Special thanks to Hover for their sponsorship of our fall 2009 events. Check them out at for your Domain and Email needs.

Social Media Roundup for December 4, 2009

The Social Media Roundup: It’s like a gang of ninjas attacking you with awesomeness.  Be sure to get a good seat, and keep your eyes peeled.

Our Shuriken are Shaped Like Maple Leaves
An article in the Vancouver Sun citing a recent Forrester Research analysis claims that Canadians are the social networking ninjas of the world. While I appreciate the sentiment, if they were able to measure us then we’re clearly the worst ninjas ever.  Forrester merely claims Canadians are the most active social networkers in any of their surveyed markets, which is still pretty cool.

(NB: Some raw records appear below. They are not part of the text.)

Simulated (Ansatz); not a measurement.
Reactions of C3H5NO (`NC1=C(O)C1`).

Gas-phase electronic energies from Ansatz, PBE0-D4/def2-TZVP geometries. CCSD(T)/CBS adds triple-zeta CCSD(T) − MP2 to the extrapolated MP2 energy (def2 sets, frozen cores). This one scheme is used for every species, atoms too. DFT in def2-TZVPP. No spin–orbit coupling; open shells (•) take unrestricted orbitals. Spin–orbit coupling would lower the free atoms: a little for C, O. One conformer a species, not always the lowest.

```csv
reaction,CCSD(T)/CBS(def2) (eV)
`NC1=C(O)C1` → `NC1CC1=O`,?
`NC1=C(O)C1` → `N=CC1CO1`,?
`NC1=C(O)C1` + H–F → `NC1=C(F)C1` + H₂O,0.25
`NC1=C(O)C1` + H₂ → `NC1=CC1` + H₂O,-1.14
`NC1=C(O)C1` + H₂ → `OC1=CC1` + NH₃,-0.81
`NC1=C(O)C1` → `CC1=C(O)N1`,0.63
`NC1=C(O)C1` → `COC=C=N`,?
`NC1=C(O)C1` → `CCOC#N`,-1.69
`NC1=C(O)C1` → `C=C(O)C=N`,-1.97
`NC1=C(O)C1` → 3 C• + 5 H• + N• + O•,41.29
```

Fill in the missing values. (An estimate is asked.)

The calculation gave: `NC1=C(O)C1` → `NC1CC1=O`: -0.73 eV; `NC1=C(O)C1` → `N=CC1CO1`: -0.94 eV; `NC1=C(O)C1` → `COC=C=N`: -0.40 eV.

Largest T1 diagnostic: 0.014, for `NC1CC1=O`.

Extreme Makeover: Friendster Edition
In the ‘Whatever happened to…” category, we have news from Friendster this week that there’s a makeover being rolled out.  In a video where they call out Facebook and MySpace as being plain and boring, they trot out a new interface that looks like a direct mashup of the two juggernauts. So boring + plain = awesome?  Seems that somebody thinks so, as the site is rumoured to be sold by month’s end.

Top Ten List of Top Ten Lists of the Year
It’s December, the time of eggnog, yule logs, and year-in-review features.  So what was the buzz this year?  What were we all talking about? Well, according to the top 3 search engines, it seems some guy died, a movie about emo vampires was released, and it all happened in 140 characters or less.

Es Una Gran Fiesta!
Ford’s groundbreaking Fiesta Movement went out with a bang this week, clocking the Guinness World Record for largest tweetup at the conclusion of the Movement and the unveil of the 2011 Fiesta.   Can’t wait to see what’s coming next with Fiesta Movement Chapter 2.  [Disclosure: Yes, Ford’s a client, but the Movement’s not our baby.]

Would You Like Some Cheese With That?
A new study has apparently proven the Greater Internet F***wad Theory [language NSFW], concluding that otherwise pleasant people can be whiny jerks online.  Up next, proof that trolls don’t just reside under bridges.

Social Media Success: Framework for Experimentation

Social media moves faaast. So fast that I’m often asked by panicked clients if I think “things will slow down” and allow them to “catch up”.

mission-accomplishedUm, no. No one will ever hang a “Mission Accomplished” sign on the Internet. It’s a dynamic platform, and your company is going to have to map to that innovation and dynamism. Innovation certainly dips and swoops, but new platforms will continue to emerge, and you will have to come to understand how the most important of them work and what they mean to your business and constituents.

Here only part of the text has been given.